Interesting Marshall should cite Soundgarden as one of his major influences because their presence can certainly be heard throughout this release. But given these tracks were written around 15 years ago, you have to wonder what Marshall felt he had to do to revamp the songs to better suit the soundscape of the now. “I guess the grunge era is a little bit dated but it’s still very much respected and liked,” he says.
“Finding a contemporary sound with the same style was a bit of a challenge but I worked closely with two producers [Ben Kerswell and Allan Lahey] who were great with modern technology which we were able to combine with the original style.”
I’ve got that writing bug again. Once I pick up a guitar I can’t put it down and the songs just flow.
[ Marshall ]
Back in the day when Marshall wrote these tracks, he was coming out of a very heavy band, a totally different style of music to what he would end up playing, a style he cemented in this release. “Melody has always been something that’s important in vocals, having a strong chorus. So going from something very heavy, at the time I guess it was a working class thing, that working class bands were so into that kind of thing.”
Marshall calls grunge a dated genre, and yet at his recent EP launch at The Milk Factory in Brisbane, the reception to his spin on the historical and revered sound was, Marshall says, pretty positive. “I think there’s a market for it, to come back as music does full circle. 80’s [music] made a huge comeback.

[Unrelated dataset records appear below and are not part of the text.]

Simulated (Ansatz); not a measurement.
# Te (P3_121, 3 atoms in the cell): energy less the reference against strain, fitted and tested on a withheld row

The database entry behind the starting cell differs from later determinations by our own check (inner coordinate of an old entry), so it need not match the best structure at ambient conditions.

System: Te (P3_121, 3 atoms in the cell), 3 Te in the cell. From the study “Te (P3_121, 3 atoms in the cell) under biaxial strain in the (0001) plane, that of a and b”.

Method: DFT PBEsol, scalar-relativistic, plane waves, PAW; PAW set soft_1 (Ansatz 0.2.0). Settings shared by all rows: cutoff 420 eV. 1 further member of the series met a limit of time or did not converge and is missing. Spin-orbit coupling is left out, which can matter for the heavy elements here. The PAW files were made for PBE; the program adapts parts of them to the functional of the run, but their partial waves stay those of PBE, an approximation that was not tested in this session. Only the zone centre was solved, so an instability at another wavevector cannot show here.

“There’s a lot of glam rock and hairspray rock bands that are making a comeback and it’s all got a lot to do with making money as a band and trying to survive–nowadays the only way to make money, I would assume, is touring. To get bums on seats.
“Downloads and record sales aren’t helping anymore.”
Touring further off the back of this EP is, Marshall says, the only way he can conceive of him getting his music out there and understood. “Touring is the only way to make a mark. In the 80s when you first began as a band the only way to be heard was to play gigs. You’d win over a crowd and you’d have a following.
“The only way I can see forward at the moment is to just gig, and gig, and gig.”
He’s sat on these tracks for a number of years, given them a rejuvenated cloak so they’d submerge neatly into the 2020s, and is adamant that he’ll tour to really spice up that organic rock nature of his–so what does that mean for Marshall’s future output? His creative energy? How do all these elements impact his new material if he’s to stay on this particular train? “I’m always writing,” Marshall stresses. “I’ve got that writing bug again. Once I pick up a guitar I can’t put it down and the songs just flow.”
“It’s a process–you write the songs, you work them out with the band, they become something of your own. You want to record them, release it, gig it, tour it–it’s a continuous cycle.”